Chechen soldiers to fight against Wagner group in Russia: 'A knife in the back'
Ramzan Kadyrov said his forces were ready to help put down a mutiny by Wagner mercenary chief Yevgeny Prigozhin.
Chechen leader Ramzan Kadyrov said on Saturday finally issued a statement on the stand-off between Wagner and Russia's defence ministry, denouncing the mercenary outfit and his forces were ready to help put down the mutiny by outfit chief Yevgeny Prigozhin and to use harsh methods if necessary.
Kadyrov in a statement called Prigozhin's behaviour "a knife in the back" and called on Russian soldiers not to give in to any “provocations.”
In Russia's first armed insurrection since the Chechen wars 20 years ago, heavily armed fighters from Prigozhin's Wagner militia group were in control of the streets of Rostov-on-Don, a city of more than a million people close to the border with Ukraine.

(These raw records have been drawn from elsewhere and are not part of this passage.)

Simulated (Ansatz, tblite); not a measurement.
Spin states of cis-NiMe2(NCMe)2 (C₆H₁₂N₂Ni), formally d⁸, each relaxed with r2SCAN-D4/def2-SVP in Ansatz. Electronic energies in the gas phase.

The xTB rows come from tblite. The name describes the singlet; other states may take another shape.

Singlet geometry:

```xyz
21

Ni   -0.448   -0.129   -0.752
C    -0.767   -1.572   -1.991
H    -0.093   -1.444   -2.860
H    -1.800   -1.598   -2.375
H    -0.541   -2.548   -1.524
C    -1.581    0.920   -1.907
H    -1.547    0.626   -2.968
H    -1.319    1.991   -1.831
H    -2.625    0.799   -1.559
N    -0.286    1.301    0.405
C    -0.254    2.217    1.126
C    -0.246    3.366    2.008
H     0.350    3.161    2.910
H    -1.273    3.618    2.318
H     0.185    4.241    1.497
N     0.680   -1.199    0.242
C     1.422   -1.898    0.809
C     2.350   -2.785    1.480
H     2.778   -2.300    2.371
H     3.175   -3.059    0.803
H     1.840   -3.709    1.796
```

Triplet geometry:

Vladimir Putin vows to crush 'armed mutiny'
Russian President Vladimir Putin vowed to crush what he called an armed mutiny after the private army of mercenary boss Yevgeny Prigozhin seized control of a southern city as part of an attempt to oust the military leadership.
Prigozhin said he had captured the headquarters of Russia's Southern Military District there, after leading his forces into Russia from Ukraine. The city serves as the main rear logistical hub for Russia's invasion force.
A Russian security source told news agency Reuters that Wagner fighters had also taken control of military facilities in the city of Voronezh, further north on the road towards Moscow.
Moscow Red Square blocked off by metal barriers
In Moscow, there was an increased security presence on the streets. Red Square was blocked off by metal barriers.
"Excessive ambitions and vested interests have led to treason," Putin said in a televised address, calling the mutiny a "stab in the back".
"It is a blow to Russia, to our people. And our actions to defend the Fatherland against such a threat will be harsh."
"All those who deliberately stepped on the path of betrayal, who prepared an armed insurrection, who took the path of blackmail and terrorist methods, will suffer inevitable punishment, will answer both to the law and to our people," Putin said.
In a series of hectic messages overnight, Prigozhin demanded defence minister Sergei Shoigu and the chief of the general staff Valery Gerasimov come to see him in Rostov. Western capitals said they were closely following the situation in nuclear-armed Russia. The White House said President Joe Biden was briefed.
Allegations of airstrike
Prigozhin launched the apparent mutiny on Friday after alleging that the military had killed a large number of his fighters in an airstrike. The defence ministry denied it.
"Those who destroyed our lads, who destroyed the lives of many tens of thousands of Russian soldiers, will be punished. I ask that no one offer resistance...," Prigozhin said.
"There are 25,000 of us and we are going to figure out why chaos is happening in the country," he said, promising to destroy any checkpoints or air forces that got in Wagner's way. He later said his men had been involved in clashes with regular soldiers and had shot down a helicopter.
Russia's FSB security service opened a criminal case against Prigozhin for armed mutiny and said his statements were "calls for the start of an armed civil conflict on Russian territory".